There are photos of champion horses, porcelain horses, a wooden hobbyhorse, horse trophies and ribbons, videotapes of horse races, books about horses. Even the phone machine answers with the racetrack's trumpet call.

"It's all Julie's," Keene says of the home and what's in it. "Julie's the successful one in this family. I don't own a thing. Really. Just a bike."

He's overlooking the memorabilia of his years on the racetrack. Photographs of Keene and this season's winners will soon go into a new scrapbook at his home. His other scrapbooks already fill an entire living-room wall cabinet. Videotapes document another aspect of his career.

"Twice, I was in races where a jockey got killed," Jack Keene says. "One time, everybody was in close quarters and it was getting tighter and tighter. I knew one of the guys had went down, trampled.

"The other time, I was in front and I didn't even know there was a wreck."
He puts on a videotape of one of his spills at Centennial racetrack. That time, he jumped off his tumbling mount just in time.
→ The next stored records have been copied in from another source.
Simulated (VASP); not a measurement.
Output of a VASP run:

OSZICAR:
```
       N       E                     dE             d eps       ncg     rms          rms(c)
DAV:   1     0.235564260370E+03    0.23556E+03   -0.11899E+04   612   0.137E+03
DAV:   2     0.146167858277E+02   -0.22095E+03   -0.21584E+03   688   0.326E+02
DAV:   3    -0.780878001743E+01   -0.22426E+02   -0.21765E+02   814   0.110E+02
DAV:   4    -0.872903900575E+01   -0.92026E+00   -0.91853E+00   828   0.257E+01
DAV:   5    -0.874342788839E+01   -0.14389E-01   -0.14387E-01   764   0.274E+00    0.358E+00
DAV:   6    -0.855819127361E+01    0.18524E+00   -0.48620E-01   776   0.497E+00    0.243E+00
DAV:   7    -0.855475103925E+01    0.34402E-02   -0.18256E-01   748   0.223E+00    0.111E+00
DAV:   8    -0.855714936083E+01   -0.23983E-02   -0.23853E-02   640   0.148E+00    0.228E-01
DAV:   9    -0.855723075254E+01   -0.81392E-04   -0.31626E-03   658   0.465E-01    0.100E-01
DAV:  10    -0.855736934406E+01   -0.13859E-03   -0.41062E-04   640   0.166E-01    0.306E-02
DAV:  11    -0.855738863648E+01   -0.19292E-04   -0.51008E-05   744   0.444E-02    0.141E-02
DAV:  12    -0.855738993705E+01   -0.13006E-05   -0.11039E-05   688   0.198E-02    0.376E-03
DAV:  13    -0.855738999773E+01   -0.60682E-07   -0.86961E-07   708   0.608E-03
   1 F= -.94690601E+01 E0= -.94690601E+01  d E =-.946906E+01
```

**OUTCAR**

"That was one interesting traffic pattern," he says casually of the close call. He deals with the danger philosophically.

"When the unforeseen happens, you're gonna have a wreck. This is a very tough business we're in."

Three of his mounts have died of heart attacks during races. "When they go, they lay on you heavier and heavier. But they run a straight line. They must have some kind of reflex action. They finally stop. You pull so hard on them to keep their heads up."

And he's had "a whole lot" of horses break down on him during races.
"The majority of them seem to stay up after they snap a leg," Keene says. "They just seem to jab that stump into the ground. They are bred to run, even when they can't. They are fighters."

All jockeys get injured if they stay in the game, Keene says, but in June 1980, he had an especially terrible spill. He was 53 at the time.

"I saw the pictures later and I put it together in reverse," he recalls. "I was coming up on a horse, and I saw a rider rear up and start to steady his horse. I couldn't see everything, but his horse and my horse went over a fallen horse, and I was on the belly side of it. It's kind of like the world has dropped out from under you. His horse was strugglin' to get up, but he wasn't making it. My first thought was to get away from him. I started to move, but my leg didn't go with me."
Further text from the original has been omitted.